Archbishop launches fund to help victims of flooding

By staff writers
July 16, 2007

Dr John Sentamu, the Anglican Archbishop of York, has launched an appeal fund for farmers hit by recent floods in England - following his high profile visits to some of the communities involved.

The ARC-Addington Fund, which was originally launched in 2001 to help those farmers affected by the foot and mouth crisis, is specifically aimed at farmers facing hardship as a result of having their crops or livestock ruined by the floods.

Dr Sentamu asked those gathered at the recent Church of England General Synod in York to make a donation to the fund to help farmers whose crops and livestock have been wiped out. The fund has already received a donation from HRH the Prince of Wales.

The Archbishop was joined by the Bishop of Hereford, the Rt Revd Anthony Priddis, who chairs the Church of England's Panel of Rural Bishops, and will attend the opening day of the Great Yorkshire Show in Harrogate and speak to farmers at the show to inform them of the availability of the fund.

Dr Sentamu said: "The hardship fund aims to give small amounts that other people are not able to give, but that are eally needed to sustain the farm business. The full personal and financial impact of the floods will not be known for some time."

"However the immediate impact of the floods has already caused significant misery for many farmers", he added. "There are already examples of 600 sheep drowned in one far min south-east Staffordshire, 350 on another in Tamworth."

The archbishop continued: "In my own diocese in York in the village of Wilberfoss, 50 outdoor pigs drowned when the river came up so fast that the farmer could not move them."

He said: "Both big and small farmholders have been affected. In Herefordshire one farmer has lost his potato crop which covered 125 acres. In Shropshire a small holding farmer lost two-thirds of his potato crop over 30 acres."

Dr Sentamu, who was moved by the plight of those he met after the floods, explained: "We know there is a desire to help out there; in a farm near Driffield in Yorkshire a farmer was faced with having to move his livestock of 650 sheep and 120 beef cattle to ensure they weren't drowned. He had nowhere to put them. The word went out and he received offers of help from as far away as Scotland!"

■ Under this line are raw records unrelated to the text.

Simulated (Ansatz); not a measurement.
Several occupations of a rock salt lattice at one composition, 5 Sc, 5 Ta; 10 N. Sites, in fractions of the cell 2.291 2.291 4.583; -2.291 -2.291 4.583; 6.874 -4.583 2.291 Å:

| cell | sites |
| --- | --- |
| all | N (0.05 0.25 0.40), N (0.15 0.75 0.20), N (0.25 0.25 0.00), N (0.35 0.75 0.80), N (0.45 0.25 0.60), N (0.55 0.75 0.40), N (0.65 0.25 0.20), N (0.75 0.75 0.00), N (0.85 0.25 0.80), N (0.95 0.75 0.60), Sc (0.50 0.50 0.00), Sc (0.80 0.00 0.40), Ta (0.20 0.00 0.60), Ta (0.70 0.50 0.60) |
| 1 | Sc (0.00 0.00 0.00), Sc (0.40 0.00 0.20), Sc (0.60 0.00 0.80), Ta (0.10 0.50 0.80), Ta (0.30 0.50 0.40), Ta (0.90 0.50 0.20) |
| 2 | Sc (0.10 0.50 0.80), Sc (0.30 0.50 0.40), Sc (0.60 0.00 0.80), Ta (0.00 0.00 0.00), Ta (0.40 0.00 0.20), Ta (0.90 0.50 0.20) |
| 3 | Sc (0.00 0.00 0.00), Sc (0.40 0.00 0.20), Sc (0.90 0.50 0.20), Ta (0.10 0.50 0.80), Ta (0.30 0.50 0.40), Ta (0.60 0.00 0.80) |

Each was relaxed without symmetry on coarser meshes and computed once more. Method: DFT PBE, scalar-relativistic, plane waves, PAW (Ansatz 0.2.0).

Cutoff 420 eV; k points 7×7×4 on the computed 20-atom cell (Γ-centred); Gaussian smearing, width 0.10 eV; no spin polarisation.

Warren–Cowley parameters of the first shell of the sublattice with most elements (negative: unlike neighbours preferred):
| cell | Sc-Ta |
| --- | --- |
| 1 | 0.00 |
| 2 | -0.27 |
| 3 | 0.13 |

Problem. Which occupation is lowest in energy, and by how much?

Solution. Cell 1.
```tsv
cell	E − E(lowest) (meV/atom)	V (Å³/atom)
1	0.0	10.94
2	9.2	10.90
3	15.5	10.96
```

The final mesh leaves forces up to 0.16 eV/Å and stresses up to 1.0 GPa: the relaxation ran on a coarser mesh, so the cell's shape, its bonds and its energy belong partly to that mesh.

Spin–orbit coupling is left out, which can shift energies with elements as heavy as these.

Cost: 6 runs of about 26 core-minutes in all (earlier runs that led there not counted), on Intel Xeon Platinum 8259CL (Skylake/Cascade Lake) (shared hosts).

The ARC-Addington Fund will provide a package of pastoral support and hardship payments to any farmers who have been adversely affected by the recent floods. Working with Farming Help Partners, Farm Crisis Network and the Royal Agricultural Benevolent Institution, the ARC-Addington Fund will offer small hardship payments to farmers on a case by case basis.

The fund is particularly keen to support farmers who were not able to insure their crops and livestock. These cannot be general compensation payments but if people are insured and are still in genuine hardship, then they should apply.

Farmers can call the Farming Help Partnership on 07002 326 326 and will be put directly in contact with a volunteer from Farm Crisis Network who will visit them, talk through the application and help them complete the form.

This will then be submitted to the ARC-Addington Fund, the adjudication panel will meet regularly and aim to turn around the application within five working days. None of the donations will be used for administration, all administration costs are covered by other means.

The ARC-Addington Fund was set up by the Arthur Rank Centre [the churches rural resources centre in Warwickshire] in 2001 during the foot and mouth epidemic, which distributed £10.3 million to farmers in 15 months.

The Fund continues its work by providing strategic housing support for those who loose their homes when their rural business ends and this will continue beyond the current extreme circumstances.